Hypothesis Testing Notes (STTN327, Unit 04)

Hypothesis Testing: Key Concepts and R Implementation (STTN327, Unit 04)

Purpose: test whether population parameters (means, proportions) align with hypothesized values or relationships between groups.
Types covered:
- Mean of 1 population (μ)
- Means of 2 independent populations (μ1, μ2)
- Means of 2 dependent (paired) populations (μD)
- Non-parametric tests ( Wilcoxon )
- Chi-squared tests (Goodness-of-fit and Independence)
R focus: primary functions and typical options; how to interpret outputs and check assumptions.

1) Hypothesis tests for the mean of 1 population (µ)

Basic one-sample t-test in R:
- Function: $t.test(X)$
- Null hypothesis: $H0: \mu = \mu0$ (default $\mu_0 = 0$ if not specified)
- Alternatives: $alternative = {"less", "greater", "two.sided"}$
- Specifying a hypothesized mean: $mu = \mu_0$
- Notes: Type "?t.test" for more options.
Key formula (one-sample):
- Test statistic: $t = \frac{\bar{X} - \mu_0}{s/\sqrt{n}}$
- Degrees of freedom: $df = n - 1$
- Interpretation: p-value assesses evidence against $H0: \mu = \mu0$ in favor of the specified alternative.
Example: Test if population mean body temperature is > 36 using 5 observations.
- Data: $temp = c(33, 38, 37, 39, 36)$
- R command: $t.test(temp, alternative = "greater", mu = 36)$
- Output (interpreted):
- t = 0.58277, df = 4, p-value = 0.2957
- Alternative: true mean is greater than 36
- 95% CI: (34.40513, Inf)
- Sample mean: 36.6
- Takeaway: with this small sample, there is not enough evidence to conclude that the population mean exceeds 36 at the 5% level.
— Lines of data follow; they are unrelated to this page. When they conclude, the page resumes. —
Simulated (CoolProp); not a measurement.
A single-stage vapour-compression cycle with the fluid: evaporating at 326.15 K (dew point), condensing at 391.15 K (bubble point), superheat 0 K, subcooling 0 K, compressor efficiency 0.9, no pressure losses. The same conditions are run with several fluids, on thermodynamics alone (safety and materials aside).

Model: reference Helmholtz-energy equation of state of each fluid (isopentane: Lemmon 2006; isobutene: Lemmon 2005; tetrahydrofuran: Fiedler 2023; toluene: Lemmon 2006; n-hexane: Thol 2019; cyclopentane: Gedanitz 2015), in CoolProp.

2) Testing for normality (prerequisite for t-tests)

Why test normality?
- The t-test assumes that the underlying population is approximately normal (especially relevant for small samples).
- If the normality assumption is violated, p-values from t.test may not be trustworthy; consider non-parametric methods.
Graphical tests (to assess normality):
- Normal QQ-plot (qqnorm + qqline)
- Box-plot (less definitive for normality)
- Histogram with kernel density and overlaid normal density
Example (graphical):
- Data: temp <- c(33, 38, 37, 39, 36)
- Commands:
- QQ-plot: qqnorm(temp);\qqline(temp)
- Box-plot: $boxplot(temp)$
- Histogram with overlay: $hist(temp, freq = FALSE)$
 - Add density plot: d <- density(temp); lines(d, lty = 2)
 - Overlay normal density: lines(d$x, dnorm(d$x, mean(temp), sd(temp)))
Formal test: Shapiro-Wilk test
- Command: $shapiro.test(X)$
- Null: $H_0: X$ comes from a normally distributed population; Alternative: not normal.
- Example: temp <- c(33, 38, 37, 39, 36)
- Output: W = 0.9427, p-value = 0.6853
- Interpretation: fail to reject normality (in this example).
Conclusion about normality:
- If data are from a normal population, p-values from t.test can be trusted.
- If not normal, consider non-parametric methods (e.g., Wilcoxon tests) instead of t-tests.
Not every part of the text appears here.